Index_select where the indices are 2D rather than 1D?

TheMountain · May 19, 2023, 6:53pm

Hi!

I’m trying to make my own nn.Module where the input and outputs are both 2D grayscale images. Each 2D output pixel (ignoring batches for now) will copy a pixel in the input 2D image, according to a provided lookup tensor of 2D co-ordinates. So, for example, this snippet would rotate the corner pixels (the ones with values 40 to 43) of the input 4x4 image clockwise:

        input_image = torch.Tensor([
            [40,  1,  2, 41],
            [ 3,  4,  5,  6],
            [ 7,  8,  9,  1],
            [42,  2,  3, 43]
        ])

        coords_to_look_up = torch.Tensor([
            [[3, 0], [0, 1], [0, 2], [0, 0]],
            [[1, 0], [1, 1], [1, 2], [1, 3]],
            [[2, 0], [2, 1], [2, 2], [2, 3]],
            [[3, 3], [3, 1], [3, 2], [0, 3]],
        ]).long()

        result_i_want = torch.Tensor([
            [42,  1,  2, 40],
            [ 3,  4,  5,  6],
            [ 7,  8,  9,  1],
            [43,  2,  3, 41]
        ])

What operation would I perform on input_image and coords_to_look_up to produce result_i_want? I found index_select, but it seems to only deal with 1D cases.

Thanks for any help.

ptrblck · May 19, 2023, 8:35pm

Direct indexing should work:

input_image[coords_to_look_up[:, :, 0], coords_to_look_up[:, :, 1]]

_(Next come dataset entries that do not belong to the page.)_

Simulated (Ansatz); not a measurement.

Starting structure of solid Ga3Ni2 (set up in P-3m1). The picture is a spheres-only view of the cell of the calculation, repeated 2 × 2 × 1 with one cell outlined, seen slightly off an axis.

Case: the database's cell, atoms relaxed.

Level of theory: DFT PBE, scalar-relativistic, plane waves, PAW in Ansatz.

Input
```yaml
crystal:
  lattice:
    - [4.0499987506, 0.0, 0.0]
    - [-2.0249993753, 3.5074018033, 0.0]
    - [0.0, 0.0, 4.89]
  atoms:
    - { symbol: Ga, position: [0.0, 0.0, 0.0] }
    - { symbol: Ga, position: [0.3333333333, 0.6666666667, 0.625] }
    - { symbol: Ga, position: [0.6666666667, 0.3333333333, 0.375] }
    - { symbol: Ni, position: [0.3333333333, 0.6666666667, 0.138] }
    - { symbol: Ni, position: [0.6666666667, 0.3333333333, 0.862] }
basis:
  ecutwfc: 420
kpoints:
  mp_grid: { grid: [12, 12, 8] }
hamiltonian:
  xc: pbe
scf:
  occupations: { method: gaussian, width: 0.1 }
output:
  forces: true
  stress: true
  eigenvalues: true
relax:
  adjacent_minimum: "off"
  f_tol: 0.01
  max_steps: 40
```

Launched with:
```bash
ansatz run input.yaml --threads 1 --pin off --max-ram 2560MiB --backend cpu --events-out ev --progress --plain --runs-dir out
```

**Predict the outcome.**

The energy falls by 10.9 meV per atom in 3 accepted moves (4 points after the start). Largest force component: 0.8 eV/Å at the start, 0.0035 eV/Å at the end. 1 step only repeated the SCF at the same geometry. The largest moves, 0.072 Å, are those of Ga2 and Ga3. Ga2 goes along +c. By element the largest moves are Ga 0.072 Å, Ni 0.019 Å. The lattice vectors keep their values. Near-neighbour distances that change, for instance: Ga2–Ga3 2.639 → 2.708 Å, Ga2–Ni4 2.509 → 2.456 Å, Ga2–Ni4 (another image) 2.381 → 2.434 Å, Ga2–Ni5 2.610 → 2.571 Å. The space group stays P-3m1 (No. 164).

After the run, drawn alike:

TheMountain · May 19, 2023, 8:47pm

Thank you! Your solution looks better than the monstrosity I just came up with, which I’ve put here as some sort of Friday horror show for you:

        x_width = input_image.size(1)
        y_width = input_image.size(0)
        input_array_flat = input_image.flatten(0)
        coord_sources_flat = coords_to_look_up.flatten(0)
        mult_y_by_x_size = torch.tensor([x_width, 1]).flatten(0).repeat(x_width * y_width)
        coords_y_scaled = coord_sources_flat * mult_y_by_x_size
        just_x_coords        = torch.as_strided(coords_y_scaled, (x_width * y_width,), (2,), 1)
        just_y_scaled_coords = torch.as_strided(coords_y_scaled, (x_width * y_width,), (2,))
        indices_flat = just_x_coords + just_y_scaled_coords
        result_i_want_flat = input_array_flat.index_select(0, indices_flat)
        
        result_i_want = result_i_want_flat.reshape((y_width, x_width))